There have been a spate of protests involving historic objects and art in recent years, with activists splattering paint, soup and other substances on artworks such as the Mona Lisa and Van Gogh’s “Sunflowers” to call attention to issues including the climate crisis — and prompting an international plea from museums for them to stop.
This week’s incident, however, seems like “a bit of an escalation,” said Shannon Gibson, a professor at the University of Southern California who researches global environmental politics and social movements. While previous incidents in museums typically left only surface-level damage to the protective cover of an artwork or historic object, the protesters at Stonehenge placed paint directly on a renowned UNESCO World Heritage site.
Critics say such protests can alienate potential supporters of climate justice movements and create spectacle rather than effect change.
But Gibson said protest is meant to be a spectacle — and that protests at sites like museums and historic monuments reach individuals who may be sheltered from the impacts of climate change.

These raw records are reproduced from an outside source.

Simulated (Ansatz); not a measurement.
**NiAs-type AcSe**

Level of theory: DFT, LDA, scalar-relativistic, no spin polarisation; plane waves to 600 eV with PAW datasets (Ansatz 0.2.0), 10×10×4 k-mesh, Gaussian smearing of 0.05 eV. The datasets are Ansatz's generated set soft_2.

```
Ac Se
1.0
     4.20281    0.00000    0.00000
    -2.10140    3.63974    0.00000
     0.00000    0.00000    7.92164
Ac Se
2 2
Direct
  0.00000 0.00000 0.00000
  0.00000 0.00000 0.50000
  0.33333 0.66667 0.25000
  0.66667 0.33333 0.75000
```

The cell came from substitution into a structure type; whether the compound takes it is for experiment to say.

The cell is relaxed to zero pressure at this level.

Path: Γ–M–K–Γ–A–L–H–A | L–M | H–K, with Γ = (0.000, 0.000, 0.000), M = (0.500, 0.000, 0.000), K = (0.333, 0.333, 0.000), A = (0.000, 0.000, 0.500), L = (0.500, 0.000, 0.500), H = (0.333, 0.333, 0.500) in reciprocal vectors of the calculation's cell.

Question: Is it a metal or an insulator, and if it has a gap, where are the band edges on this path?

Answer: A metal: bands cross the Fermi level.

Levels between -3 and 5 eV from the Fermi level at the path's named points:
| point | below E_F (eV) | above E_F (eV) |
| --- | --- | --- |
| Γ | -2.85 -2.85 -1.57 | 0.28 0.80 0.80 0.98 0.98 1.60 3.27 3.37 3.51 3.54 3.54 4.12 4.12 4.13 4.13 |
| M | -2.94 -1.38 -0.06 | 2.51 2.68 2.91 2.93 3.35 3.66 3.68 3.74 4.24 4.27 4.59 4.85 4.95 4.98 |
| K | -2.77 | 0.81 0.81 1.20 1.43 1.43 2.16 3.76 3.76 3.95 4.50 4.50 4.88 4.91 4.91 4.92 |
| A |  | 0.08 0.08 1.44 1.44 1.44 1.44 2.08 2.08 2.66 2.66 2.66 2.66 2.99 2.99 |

“We don’t need to protest on the islands, on the coasts or in the Arctic — they get it, they know it, they live it,” she said. “This is saying to the people that hold the money, make the decisions and control the fossil fuels: ‘This is affecting you, too.’”
In targeting an ancient structure, something people “think could never change,” Gibson said, such protests provide “a juxtaposition between what has withstood the test of time and what will not if we don’t solve the climate crisis.”
Stonehenge’s unique stone circle was constructed about 2500 B.C. to align with the movements of the sun. On the summer solstice — the longest day of the year — thousands gather to watch the sun rise through a gap in the outer circle of stones.
UNESCO describes the site as the “most architecturally sophisticated prehistoric stone circle in the world.”